My right honourable friend the Financial Secretary to the Treasury (Jane Kennedy) has today made the following Written Ministerial Statement.
Tax credits today provide support to 20 million people including around 6 million families and 10 million children. Take-up of tax credits is a significant success. Tax credits have played a key role in tackling child poverty: since 1998-99, 600,000 children have been lifted out of relative poverty, compared to a doubling of child poverty in the previous 20 years. Tax credits also play a major role in moving people into work and helping people move up the employment ladder, ensuring that work pays over welfare.
Over the past 12 months, HM Revenue and Customs (HMRC) has significantly accelerated its work programme for measuring error and fraud in the tax credits system and has today published its estimates for both 2005-06 and 2006-07. A copy of these statistics has been deposited in the Libraries of both Houses and is available on the HMRC website.
The figures show that HMRC has reduced the level of error favouring the customer from 9.2 per cent of all tax credit entitlement in 2003-04 to 7.6 per cent in 2006-07, and the levels of fraud from 0.6 per cent in 2003-04 to 0.2 per cent in 2006-07.
I have today set HMRC a target to further reduce levels of error and fraud to no more than 5 per cent of finalised entitlement by the end of March 2011. HMRC is committed to achieving this challenging target.
HMRC has strengthened its strategy for reducing error and fraud, building on the tax credits transformation programme. This programme has improved HMRC's understanding of tax credit customers, enabling the department to better support customers to get their claim right.
HMRC will deliver targeted assistance to customers making a new claim, to help them claim more easily. This could range from straightforward advice when a customer requests a claim form to intensive help over the phone or face-to-face.
Existing customers will receive support in areas in which they have difficulty to ensure that they are providing the correct information on which to base their awards, and help with the renewals process. For example, during this year’s renewal window HMRC is proactively contacting vulnerable customers to offer them additional assistance to renew their claims. From September, HMRC is also rolling out new services to proactively seek information from customers and make better use of information already held, to help mitigate against errors relating to an individual’s award.
HMRC is also embedding this deeper understanding of customer behaviour into its compliance programme, deploying resources to areas of greatest risk with the aim of identifying incorrect claims and supporting customers to prevent errors in the future.

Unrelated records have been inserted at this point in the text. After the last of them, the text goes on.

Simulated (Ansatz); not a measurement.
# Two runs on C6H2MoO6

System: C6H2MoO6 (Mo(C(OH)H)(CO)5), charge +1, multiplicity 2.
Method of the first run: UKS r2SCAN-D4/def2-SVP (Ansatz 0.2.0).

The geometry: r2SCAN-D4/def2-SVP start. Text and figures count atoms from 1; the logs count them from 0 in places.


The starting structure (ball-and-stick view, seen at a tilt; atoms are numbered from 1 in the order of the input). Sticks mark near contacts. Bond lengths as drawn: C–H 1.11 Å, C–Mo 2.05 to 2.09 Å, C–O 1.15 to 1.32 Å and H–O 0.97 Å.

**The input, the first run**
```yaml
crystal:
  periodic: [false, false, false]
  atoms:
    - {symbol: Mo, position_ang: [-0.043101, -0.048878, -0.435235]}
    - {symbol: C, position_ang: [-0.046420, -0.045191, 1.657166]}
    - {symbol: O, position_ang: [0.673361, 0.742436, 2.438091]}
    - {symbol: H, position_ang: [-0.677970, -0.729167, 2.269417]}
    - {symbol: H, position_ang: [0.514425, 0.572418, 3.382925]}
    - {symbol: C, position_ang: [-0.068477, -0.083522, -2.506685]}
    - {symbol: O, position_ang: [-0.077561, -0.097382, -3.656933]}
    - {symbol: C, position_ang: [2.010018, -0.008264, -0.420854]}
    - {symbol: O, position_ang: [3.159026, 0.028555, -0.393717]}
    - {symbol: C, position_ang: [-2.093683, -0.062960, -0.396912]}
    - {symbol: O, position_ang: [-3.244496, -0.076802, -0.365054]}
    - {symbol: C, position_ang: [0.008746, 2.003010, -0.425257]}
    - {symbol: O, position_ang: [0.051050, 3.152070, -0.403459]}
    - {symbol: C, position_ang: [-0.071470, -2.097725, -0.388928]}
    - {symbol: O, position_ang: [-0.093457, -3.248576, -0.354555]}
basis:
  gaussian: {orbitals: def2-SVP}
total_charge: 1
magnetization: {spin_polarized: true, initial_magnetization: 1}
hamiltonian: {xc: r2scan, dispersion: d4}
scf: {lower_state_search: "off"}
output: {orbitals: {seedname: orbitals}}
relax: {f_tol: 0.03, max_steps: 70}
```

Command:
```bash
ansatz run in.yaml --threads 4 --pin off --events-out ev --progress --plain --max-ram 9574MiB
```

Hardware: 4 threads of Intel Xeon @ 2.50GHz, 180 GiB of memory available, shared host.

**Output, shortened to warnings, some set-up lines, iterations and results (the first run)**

HMRC also remains vigilant to fraud. Previously published information on organised fraud shows that HMRC is successfully stopping the majority of claims identified as being submitted by organised fraudsters. The department has implemented a range of measures designed to restrict the opportunity for fraudsters to abuse the system, including tighter control on the issue of claim forms, fraud awareness training for staff, and deploying compliance officers in tax credit call centres.
These measures, combined with the closure of the e-portal, have significantly reduced the level of identified losses due to organised fraud from the levels in 2005-06. In 2006-07, HMRC identified attempts to defraud the tax credit system of around £252 million. Of this, the vast majority—some £212 million—was detected by HMRC before any money was paid out.